Documented Growth of the Marsh in the plain of Troy

Historical satellite pictures at Google Earth prove that the marsh in the plain in front of Hisarlik grew larger between 2016 and 2019. 




The photos above are dated in their top left corners.  The first photo is from June, 2016. The second photo is from February, 2019. In the later photo, the marsh has grown a tail at its south end that reaches nearly to the bottom of the photo. This tail still exists in the October, 2020 photo below, which is the latest image available from Google.  The extended portion of the marsh does not occur in any of the earlier images, which go back to 2006. 


I don't have an interpretation of this.  I would expect a marsh that is being drained like this one to shrink rather than grow, but I can't really justify my expectation.  

Perhaps water is undermining the mound. I think the marsh is on top of a buried city, so, I wonder if the land is settling into the ruins below.  But surely marshes expand for reasons other than water and buried ruins.  

It seems certain that agribusiness would be making money on that land if they could. They used to make money from it. All of the historical pictures show planting and harvesting going on in that area, until 2019.  There must be a good reason they are no longer using that land to make money.   

There are no Google images for any years between 2016 and 2019.  Whether the productivity of that land was lost gradually or suddenly we cannot be sure.  The story of how it happened can be known, however, because people involved in agriculture in that area are still alive to be interviewed.  Finding out what happened would be a good topic for a young researcher who speaks Turkish.  

Why would a marsh grow like that? 

Friday, August 12, 2022

A Theory about the Greek Camp in the Iliad

Perhaps it is a myth

Perhaps the idea of the camp is based on looking down from Hissarlik and seeing shapes and even standing stones in the plain. It comes from a time when the existence of the city in the plain had faded from memory, and the citadel on the hill was all that anyone knew for certain.  One explanation for the irregularities and blocks in the plain was that a city had existed in the plain, the other was that the Greeks had built walls and lived behind them for ten years while besieging the city. Eventually, the heroic untruth won out over the boring truth, and Trojan constructions were thought to be Greek after that. 

I have been wanting to write about an anomaly in the plain of Troy that is not among the 17 so far discussed on this blog.  This seems like a good place to bring it up.  There is an unnatural looking, 800 meter long, isolated hill NNW of the great city in the plain.  


























This isolated mound lies NW of the citadel around 1.7 miles. The ancient geographer Strabo (1st century bce) tells us that the Greek camp was 20 stades from Troy, which is around 2.2 miles.  The far end of the anomaly lies 2.1 miles from the citadel.  

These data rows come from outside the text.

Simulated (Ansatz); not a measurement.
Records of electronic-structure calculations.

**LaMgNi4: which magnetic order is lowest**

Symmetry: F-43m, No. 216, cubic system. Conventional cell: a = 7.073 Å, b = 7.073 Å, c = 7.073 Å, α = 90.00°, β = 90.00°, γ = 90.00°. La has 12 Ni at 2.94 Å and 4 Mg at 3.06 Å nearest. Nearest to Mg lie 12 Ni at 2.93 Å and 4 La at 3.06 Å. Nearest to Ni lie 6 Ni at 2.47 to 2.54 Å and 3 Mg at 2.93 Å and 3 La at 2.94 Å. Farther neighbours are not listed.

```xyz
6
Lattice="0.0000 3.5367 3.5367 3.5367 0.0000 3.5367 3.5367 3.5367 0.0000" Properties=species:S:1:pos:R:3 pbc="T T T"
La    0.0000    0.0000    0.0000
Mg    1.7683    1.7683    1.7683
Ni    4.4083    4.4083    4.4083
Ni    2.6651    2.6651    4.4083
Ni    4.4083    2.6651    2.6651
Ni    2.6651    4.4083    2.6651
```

I don't know what this mound looked like in Strabo's time. But perhaps it seemed more like a construction than a mound at that time.  Before that, it was perhaps a ruin, perhaps a tower and supporting structure.  This would have challenged imaginations to explain it.  Once the idea that the Trojans had lived in the flood plain had been lost, the idea that the ruins in the plain were Greek was easier to accept.  With that, the utterly unlikely story about invaders getting off their boats and building walls and towers could gain currency.  

The alleged Greek camp is not the only theory that might have been invented to explain the irregularities in the plain.  The theory of the Fort of Heracles might also have originally gained life as an explanation for an irregularity in the plain, maybe the one we see above.  Below are two quite different translations of Iliad book XX, line 144f; first by Andrew Lang and Walter Leaf, then by A.T. Murray.

Thus spake the blue-haired god, and led the way to the mounded wall of heaven-sprung Herakles, that lofty wall built him by the Trojans and Pallas Athene, that he might escape the monster and be safe from him, what time he should make his onset from the beach to the plain. There sate them down Poseidon and the other gods, and clothed their shoulders with impenetrable cloud.
 
So saying, the dark-haired god led the way to the heaped-up wall of godlike Heracles, the high wall that the Trojans and Pallas Athene had builded for him, to the end that he might flee thither and escape from the monster of the deep, whenso the monster drave him from the seashore to the plain. There Poseidon and the other gods sate them down, and clothed their shoulders round about with a cloud that might not be rent; and they of the other part sat over against them on the brows of Callicolone, round about thee, O archer Phoebus, and Aries, sacker of cities.

The Fort of Hercules was supposed to have been built with divine assistance to protect Hercules when he fought a sea monster. Could the idea of such a fortress have been based on the mound in the pictures above? It would have been much closer to the shoreline in Homer's time.